EYE Magazine - Thursday, April 07, 2005

Diabolical pursuits

By Paul Carlucci

Scott McClelland is a quintessential Jekyll and Hyde character. one minute he's soft spoken and genial, with a welcoming smile. The next, he's shooting this disgusted look right through you, feral revulsion running through his eyes.

It's a suitable duality for the producer of Canada's largest sideshow, Carnival Diablo, and McClelland dips deeper into his dark side as showtime draws near. On April 1st at The Opera House, Diablo marked it's 13th Anniversary, a special benchmark for the sort of man who keeps a stuffed two headed calf in his living room. Once McClelland takes the stage, he is Nikolai Diablo, an imposing ringmaster with a cartoonish leer, ashen face and a stark, black X stamped into his forehead.

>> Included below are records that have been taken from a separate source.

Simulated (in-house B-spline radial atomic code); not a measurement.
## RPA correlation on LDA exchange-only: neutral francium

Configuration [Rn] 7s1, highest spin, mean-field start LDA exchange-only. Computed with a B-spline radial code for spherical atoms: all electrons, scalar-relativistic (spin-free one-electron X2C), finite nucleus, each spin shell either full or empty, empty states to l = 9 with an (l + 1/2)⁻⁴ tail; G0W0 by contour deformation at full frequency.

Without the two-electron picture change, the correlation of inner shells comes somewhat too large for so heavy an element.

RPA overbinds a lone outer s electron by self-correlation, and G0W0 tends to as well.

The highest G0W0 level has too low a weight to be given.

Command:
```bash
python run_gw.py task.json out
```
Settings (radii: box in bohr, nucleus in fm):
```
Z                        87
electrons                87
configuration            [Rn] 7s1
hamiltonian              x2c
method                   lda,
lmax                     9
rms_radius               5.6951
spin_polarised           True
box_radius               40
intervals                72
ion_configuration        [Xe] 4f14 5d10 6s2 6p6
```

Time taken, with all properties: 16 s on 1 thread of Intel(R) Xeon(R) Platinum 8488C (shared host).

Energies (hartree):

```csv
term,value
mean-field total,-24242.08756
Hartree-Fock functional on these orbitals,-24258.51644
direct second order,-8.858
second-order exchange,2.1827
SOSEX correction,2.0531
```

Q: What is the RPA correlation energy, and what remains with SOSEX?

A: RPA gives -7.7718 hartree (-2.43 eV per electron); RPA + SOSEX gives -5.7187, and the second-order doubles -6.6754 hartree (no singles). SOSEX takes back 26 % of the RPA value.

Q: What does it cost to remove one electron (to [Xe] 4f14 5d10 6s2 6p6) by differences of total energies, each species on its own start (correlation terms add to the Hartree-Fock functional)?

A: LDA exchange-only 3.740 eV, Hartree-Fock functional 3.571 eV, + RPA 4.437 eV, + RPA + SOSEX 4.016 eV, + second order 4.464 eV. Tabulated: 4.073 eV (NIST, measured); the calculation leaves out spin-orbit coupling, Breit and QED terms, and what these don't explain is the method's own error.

The carnival has come a long way since it's Calgary beginnings as an interactive document of the Victorian sideshows of old. Then, it was a stationary tourist attraction designed to venerate the success of his grandparents, two love struck Ukranian immigrants who built one of Canada's first sideshows.

The Victorian decor is still a part of the performance but today's Diablo represents a new phase in sideshow developement . Where Jim Rose Circus is a gaggle of foul mouthed skids stapling dollar bills to their foreheads and the Brothers Grimm Sideshow is sadly sanitized, Carnival Diablo is a dark experience steeped in art and character, reinforced by eloquent scripts and a surreal stage presence.

The first half of the show is all Nikolai. Beneath the ornate arch festooning the stage, he starts with a game of Russian Roulette: an audience member conceals a spike beneath one of a dozen paper bags and, reading the participants eyes, Nikolai flattens all but the menacing bag with his out stretched palm. He moves on to mind reading and a group seance and, by the time he eats razor blades and drinks boiling water, the audience is under his hex.

The second half mixes the old with the new. There's the traditional sideshow fare: strongman SINN bends iron bars in his teeth; Countess Vanessa eats bugs with a glass of wine and burns off the calories with a barefoot stroll across broken glass; Istvan Betyar swallows a broadsword and bows from the waist. The modernity comes in the show's climax, which leaves the audience stunned: Phillipe Barbosa hoists himself off the stage by two meathooks pierced through the flesh of his back. Languid and lithe, he swings around like a ballerina's nightmare, blood streaming from his wounds.

The Diablo spell lingers long after the curtain closes, as the audience files out to the suddenly strange universe of streetcars and bars along Queen st. East.